I had basic introduction to computability theory via Turing machines with some, rather basic, results. My background is a mixture of an undergraduate level math and cs. Now, I am looking for something more advanced, but still rather introductory/intermediate and gently paced. For example, I don't feel the need to jump right into something like Soare's Recursively Enumerable Sets and Degrees.
I have narrowed down my search for an optimal textbook to the following two titles:
- Computability: An Introduction to Recursive Function Theory by N.J. Cutland
- Computability, Complexity, and Languages: Fundamentals of Theoretical Computer Science by Davis, Sigal and Weyuker - this book also contains additional content like Automata theory, which is a nice bonus
I am interested in any of the following:
- Comparison of those two books (omitting parts in Davis's book like Grammars and Automata which are not in Cutland's book) and which one is by your opinion better.

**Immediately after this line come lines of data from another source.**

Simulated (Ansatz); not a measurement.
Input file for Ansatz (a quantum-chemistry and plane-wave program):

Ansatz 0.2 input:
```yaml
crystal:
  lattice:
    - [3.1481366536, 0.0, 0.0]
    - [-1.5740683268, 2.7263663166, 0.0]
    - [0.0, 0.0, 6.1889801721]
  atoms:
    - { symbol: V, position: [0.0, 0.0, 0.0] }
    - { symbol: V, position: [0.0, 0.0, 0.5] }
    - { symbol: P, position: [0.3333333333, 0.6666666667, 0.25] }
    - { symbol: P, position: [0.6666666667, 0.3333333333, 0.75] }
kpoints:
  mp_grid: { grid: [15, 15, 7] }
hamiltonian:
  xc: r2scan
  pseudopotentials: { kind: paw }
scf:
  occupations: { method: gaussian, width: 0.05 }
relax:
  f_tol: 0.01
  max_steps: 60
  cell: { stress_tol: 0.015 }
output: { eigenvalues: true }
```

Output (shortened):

- Opinion/review on one of the two mentioned books.
- Reference for another good introductury/intermediate level computability theory book.
Thank you for reading and for any kind of an opinion.
Cutland is quite excellent, in a slightly old-school way.
Barry Cooper's Computability Theory is also really very good.
For more, see the freely downloadable Beginning Mathematical Logic: A Study Guide, particularly pp 167--168.